BACKGROUND OF THE INVENTION
[0002] In semiconductor manufacturing, plasma ashing is the process of removing a photoresist from an etched semiconductor wafer. Plasma in this context is a gaseous mixture of ionized and excited state neutral atoms and molecules. A plasma producing apparatus, also referred to as a plasma reaction apparatus, produces a monatomic reactive species of oxygen or another gas required for the ashing process. Oxygen in its monatomic or single atom form, as O* free radicals rather than O2, is the most common reactive species, although excited state and ionized forms of O2 and O3 also would be present in the plasma. The reactive species combines with the photoresist to form volatile oxides of carbon (e.g. CO, CO2) and water, which are removed from the work piece with a vacuum pump. When used for photoresist removal, the plasma reaction apparatus often is referred to as an ashing apparatus.
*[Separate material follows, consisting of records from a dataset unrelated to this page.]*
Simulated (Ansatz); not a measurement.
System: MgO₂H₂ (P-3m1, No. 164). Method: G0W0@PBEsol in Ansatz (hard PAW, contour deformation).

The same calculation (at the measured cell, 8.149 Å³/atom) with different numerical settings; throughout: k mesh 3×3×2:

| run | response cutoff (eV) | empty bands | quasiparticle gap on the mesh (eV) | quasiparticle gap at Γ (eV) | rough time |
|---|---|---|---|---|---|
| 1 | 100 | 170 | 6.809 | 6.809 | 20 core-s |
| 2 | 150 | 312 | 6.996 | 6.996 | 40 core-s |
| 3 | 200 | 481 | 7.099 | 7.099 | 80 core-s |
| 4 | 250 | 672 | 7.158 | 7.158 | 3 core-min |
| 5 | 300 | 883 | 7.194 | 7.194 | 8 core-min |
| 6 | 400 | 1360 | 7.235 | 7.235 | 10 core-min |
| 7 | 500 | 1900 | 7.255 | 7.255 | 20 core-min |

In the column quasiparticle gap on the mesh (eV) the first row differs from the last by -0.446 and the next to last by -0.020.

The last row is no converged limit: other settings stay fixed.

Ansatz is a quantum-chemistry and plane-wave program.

[0003] The plasma reaction apparatus can be either a remote (down-stream) or an in-situ plasma reaction apparatus. FIG. 1 is a simplified cross-sectional illustration of a conventional apparatus 100 used for remote plasma exposure. In apparatus 100, a plasma 104 is created by direct excitation of molecular gas, indicated by arrows 102, flowing through a plasma generation container 106, typically a quartz tube, with an inductive coil 108 encircling it. RF power is applied to the coil 108 creating atomic, ionized, and excited state gas species or plasma. The plasma production is confined to the quartz tube. A substrate 112, such as a semiconductor substrate, upon which is disposed a photoresist is positioned in a processing chamber 114 downstream from the center of the coil 108 such that the substrate 1 12 is not exposed directly to the plasma. The processing chamber 114 may be separated from the quartz tube by a gas distribution plate 116, otherwise known as a showerhead, which is configured to distribute the plasma evenly over substrate 1 12. The
processing chamber 114 includes a substrate support pedestal 120 that includes a heater (not shown) and low pressure is maintained within the processing chamber by a vacuum pump via conduit 118.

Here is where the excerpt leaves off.